Each New Hour’s Passage

Each new hour’s passage is the acolyte
Of inarticulate song and syllable,
And every passing moment is a bell,
To mourn the death of undiscerned delight.
Where is the sun that made the noon-day bright,
And where the midnight moon? O let us tell,
In long carved line and painted parable,
How the white road curves down into the night.

Only to build one crystal barrier
Against this sea which beats upon our days;
To ransom one lost moment with a rhyme,
Or, if fate cries and grudging gods demur,
To clutch Life’s hair, and thrust one naked phrase
Like a lean knife between the ribs of Time.

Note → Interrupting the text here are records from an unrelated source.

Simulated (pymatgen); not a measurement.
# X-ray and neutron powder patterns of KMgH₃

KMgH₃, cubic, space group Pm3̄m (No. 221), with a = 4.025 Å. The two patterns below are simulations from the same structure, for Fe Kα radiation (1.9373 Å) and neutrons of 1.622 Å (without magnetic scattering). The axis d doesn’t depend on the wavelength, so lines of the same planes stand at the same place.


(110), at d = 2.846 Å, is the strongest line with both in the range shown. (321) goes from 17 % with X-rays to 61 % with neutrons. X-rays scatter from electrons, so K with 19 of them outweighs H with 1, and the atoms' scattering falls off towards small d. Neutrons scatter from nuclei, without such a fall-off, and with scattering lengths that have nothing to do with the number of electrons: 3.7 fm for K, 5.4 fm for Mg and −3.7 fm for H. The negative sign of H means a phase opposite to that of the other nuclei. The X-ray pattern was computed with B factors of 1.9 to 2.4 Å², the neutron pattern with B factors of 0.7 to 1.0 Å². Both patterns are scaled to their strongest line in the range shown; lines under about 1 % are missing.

Time passes and threatens to overturn all we have struggled to achieve. Our home falls into ruin; our business goes bust; even our body starts to fail.

(Liza Voronin/The Epoch Times)
In this remarkable sonnet by Alfred Douglas, our desire to build a lasting monument to our existence is pitted against time’s power to grind it into dust. To remain alive, or even to live each moment wholly and consciously, is to exert unceasing effort. It is to be a hero, a warrior, an artist.

The poem begins with two perplexing statements – two images of time that are worth reflecting on. Firstly, the “passage” of every hour is “the acolyte/ Of inarticulate song and syllable”. Secondly, “Every passing moment is a bell,/ To mourn the death of undiscerned delight.”

Time wants us dead-beat, drowsy and undiscerning. The “acolyte of inarticulate song”? When I first read this, I saw in my mind a follower of the Greek god Dionysus: a drunken fool ready to be slain. This classical figure was then replaced by its modern day equivalent: a drug-addicted rock-star groupie with a blank, unfocused stare.

It is only by polluting our consciousness that we cleanse the doors of perception. So runs the claim. The lucid mind is a limitation, and it is by plunging into chaos that we come closer to the truth… Time and again, however, this nonsensical creed results in squalid self-destruction.

The truth is that the lucid mind is our greatest gift – and our greatest adventure. This is the mind free to think clearly, the mind we experience when the sun first shines, or after meditation. Remaining still and aware, we refine our ability to focus – the foundation of our free will.

Such a mind is always accompanied by a rush of happiness. Undaunted by distractions, we come to know a sense of order in the world and an inner purposefulness. We are no longer an acolyte, driven by another’s tune, but sovereign over ourselves. We become an individual.

Douglas suggests that our life threatens to be spent in perpetual mourning for the days that are gone, in that endless procession of “sun” and “midnight moon,” unless we redeem the time through the blood and sweat of creation. This is how I interpret: ‘O let us tell/, In long carved line and painted parable,/ How the white road curves down into the night.’

Darkness ends the first part of the sonnet; the second begins with light. The beautiful image of the “crystal barrier” to protect us from the sea of time evokes civilization at its most radiant. After our labors, we feel the calm, uplifting presence of Apollo in contrast to turbulent Dionysius. Yet do we fear this sanctuary will one day break and death will come rushing in?

Defense can turn into attack, however. In the next image, we are seen to kidnap “one lost moment” and hold it to ransom. We take it with that most hypnotic of charms, a rhyme.

What do we want in return? Life – life at its most intense. Poetry transforms the vanished past into an ecstatic vision, something permanent we can pass on to our children in the collective consciousness of language, where the living and the dead are one.

Who are we bargaining with? Destiny itself. Both “fate” and the “grudging gods” represent the absolute – what we cannot change. So what can we do if life refuses to meet our demand?

Carpe diem. In the final lines, Douglas brutally dramatizes the Roman injunction to seize the day. We yank life back by the hair, and “thrust one naked phrase/ like a lean knife’ into its ribs. Transfixing the flow of impermanence with a memorable phrase that leaps, like lightning, beyond the moment and down through the ages, we kill time and attain immortal glory.

Alfred Douglas (1870–1945) was an English author, poet and translator. This sonnet is taken from the sequence, The City of the Soul.